Binotto admitted that telling Vettel he wouldn’t be retained for 2021 was not an easy task.

“Difficult for myself, coming to the end, somehow to announce to him that we will not renew,” said the Italian. “And that maybe has been the most difficult task I’ve done myself through my career. Because when you love such a person and you really enjoy working with him, it’s always difficult to come to the end and take a decision somehow to announce it.

“So I think it has been an important moment as well for my career itself. Through difficulties you become stronger. But it’s the one that we will remember as the most difficult one.”

Vettel regards his Ferrari years as a failure, because he didn’t win a title with the Maranello team. So does Binotto agree?

“I think he is somehow right because when he joined Ferrari, he was ambitious, his objective was to win the title with Ferrari and I think together with himself, it was our dream and our objective as well. So it has been a failure for him but it has been a failure all together as a team.

“He has been very close, or at least the closest he has been was ’17 and ’18, so we had a few opportunities. But we didn’t get it, and I think somehow when your final objective is to do that, and if you do not achieve it, if it’s a failure.”

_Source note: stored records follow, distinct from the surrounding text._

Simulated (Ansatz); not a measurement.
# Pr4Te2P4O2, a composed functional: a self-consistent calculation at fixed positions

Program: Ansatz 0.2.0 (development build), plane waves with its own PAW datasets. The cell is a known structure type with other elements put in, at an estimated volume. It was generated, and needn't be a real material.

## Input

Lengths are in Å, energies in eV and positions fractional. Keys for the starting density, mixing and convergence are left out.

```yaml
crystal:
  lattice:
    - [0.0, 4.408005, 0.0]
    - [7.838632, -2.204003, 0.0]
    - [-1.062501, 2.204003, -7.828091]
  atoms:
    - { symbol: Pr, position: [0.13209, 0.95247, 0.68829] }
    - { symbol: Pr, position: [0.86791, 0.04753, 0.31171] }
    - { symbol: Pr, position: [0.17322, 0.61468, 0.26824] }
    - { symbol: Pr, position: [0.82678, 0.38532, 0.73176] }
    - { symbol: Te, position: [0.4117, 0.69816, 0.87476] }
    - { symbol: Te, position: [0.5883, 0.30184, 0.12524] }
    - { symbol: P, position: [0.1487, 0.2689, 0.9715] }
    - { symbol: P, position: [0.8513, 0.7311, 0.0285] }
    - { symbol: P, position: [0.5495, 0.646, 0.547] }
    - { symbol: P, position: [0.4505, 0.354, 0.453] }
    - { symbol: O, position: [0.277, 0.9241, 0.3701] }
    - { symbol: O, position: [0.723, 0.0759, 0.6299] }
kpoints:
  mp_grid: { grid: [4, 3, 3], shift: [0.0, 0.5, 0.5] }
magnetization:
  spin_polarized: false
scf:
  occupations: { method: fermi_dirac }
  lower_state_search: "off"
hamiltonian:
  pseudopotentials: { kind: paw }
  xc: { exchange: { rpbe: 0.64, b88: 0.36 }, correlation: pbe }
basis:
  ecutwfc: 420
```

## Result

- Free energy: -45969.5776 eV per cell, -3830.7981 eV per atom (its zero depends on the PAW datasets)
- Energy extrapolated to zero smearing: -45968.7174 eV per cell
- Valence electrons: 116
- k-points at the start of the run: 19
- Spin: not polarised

Vettel won the British Grand Prix for Ferrari in 2018, but the title remained elusive

Ferrari

He didn’t fail at Red Bull, where he won four titles on the bounce in 2010, 2011, 2012 and 2013. That run alone should earn him a spot among the all-time greats. Yes, for much of that time RBR clearly had the best car, but in two of those years it went down to the wire, and Vettel really had to work for it.

It says a lot that despite leaving the team in the lurch when he signed for Ferrari, Vettel is as loved in Milton Keynes as he is in Maranello.

“He’s just a consume professional,” says RBR boss Christian Horner. “He came to us as a young kid with a brace and a funny haircut. And he just grew up in that time as a Red Bull junior.

‘Is that Vettel with the donkey from Shrek?’ — someone nearly drove off the road!

“He’s just got such an endearing personality, he’d turn up with chocolates for the receptionist and the secretaries, and he just ended himself to everybody. He had the ability to mimic and impersonate so many different accents from cockney slang to Nigel Mansell. His Jean Todt was legendary.

“So, just a brilliant, brilliant character. And an even more brilliant driver. I mean, what we achieved together, the four consecutive world championships, the way that he went into the final race here, in 2010, and in Brazil, 2012, phenomenal, phenomenal memories.

“He just got better and better. I mean, ’10, it went down to the wire; ’11, he was truly dominant; ’12 he never gave up and came right; he won four critical races in ’12. He’d won one race before we left Europe that year and then delivered incredibly.

“Then ’13, he was just on a different level. Those nine consecutive victories were insane, and the level of intensity that he had to deliver that was outstanding.”